Report: ‘Child Migrant’ Who Drowned in Channel Actually a 28-year-old Man

Channel
GLYN KIRK/AFP via Getty Images

French prosecutors say it “appears” a 16-year-old migrant who drowned in the Channel was actually a 28-year-old man, with relatives saying France had previously rejected an asylum claim by him.

The deputy public prosecutor for Boulogne-sur-Mer, Philippe Sabatier, named the fatality as Abdulfatah Hamdallah, a Sudanese man who had been squatting in the crime-ridden ‘Calais Jungle’ encampment for some two months prior to his ill-fated voyage.

Media reports had previously described the drowned migrant as a 16-year-old child, quoting the French Minister Delegate for Citizenship, Marlene Schiappa, who herself appeared to be going by the age provided to rescuers by another passenger on the boat.
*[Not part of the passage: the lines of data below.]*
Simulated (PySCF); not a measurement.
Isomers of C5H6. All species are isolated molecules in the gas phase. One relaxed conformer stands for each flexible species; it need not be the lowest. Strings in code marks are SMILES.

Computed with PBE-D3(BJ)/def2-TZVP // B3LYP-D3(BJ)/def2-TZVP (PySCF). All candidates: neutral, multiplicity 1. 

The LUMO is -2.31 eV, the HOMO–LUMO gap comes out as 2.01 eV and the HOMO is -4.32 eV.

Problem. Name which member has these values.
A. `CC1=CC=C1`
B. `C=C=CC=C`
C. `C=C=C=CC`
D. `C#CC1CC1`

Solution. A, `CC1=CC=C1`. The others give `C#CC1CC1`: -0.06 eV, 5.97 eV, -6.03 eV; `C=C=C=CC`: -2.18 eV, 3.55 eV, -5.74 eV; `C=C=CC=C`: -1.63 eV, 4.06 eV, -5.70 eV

The new age given by Sabatier, citing recovered travel documents, appears to contradict these early reports.

“I don’t know if he had applied for asylum with British authorities, but he appears to have done so with the French authorities,” the prosecutor told the left-wing Independent website.

Relatives have now said that the French “rejected his case”, according to The Times.

Some politicians in France, who have allowed the migrant boat crisis to flourish by failing to control their own borders, allowing illegal encampments to spring up along their shoreline, and declining to stop and turn back most of the boats they detect after they have put to sea, have blamed Britain for Hamdallah’s drowning.

“How many more tragedies will it take for the British to regain an ounce of humanity?” said Pierre-Henri Dumont, a French National Assembly member representing Calais — seemingly careless of the fact that, according to his relatives, the drowned man had already been rejected for asylum by France.

How Dumont expects the British to prevent drownings in the English Channel short of laying on free ferries and flights for anyone wishing to settle in Britain is not entirely clear, as only the French could effectively put an end to the possibility of drownings by preventing departures.

Dumont suggested that the “inability to apply for asylum in Britain without being physically present is causing these tragedies” — although it is not clear how this would help the situation either, as migrants in France — a safe, first world EU member-state — would in almost all cases be deemed to be not legitimate refugees, with the appeal of illegal Channel crossings being that the British authorities are extremely ineffective at deporting migrants whose asylum claims have no merit.

Certainly the French themselves had already ruled that Hamdallah was not a genuine refugee.

Britain did take hundreds of supposed child migrants from France in 2016, after pressure from campaigners such as Lord Dubs, who compared them to the Jewish children spirited out of Germany and parts of Europe prior to the outbreak of the Second World War.

The scheme was halted when it became apparent that the migrants arriving under the Dubs programme were largely young men claiming to be around 16 or 17, not small children — with some closer in appearance to men in their late thirties than teenagers.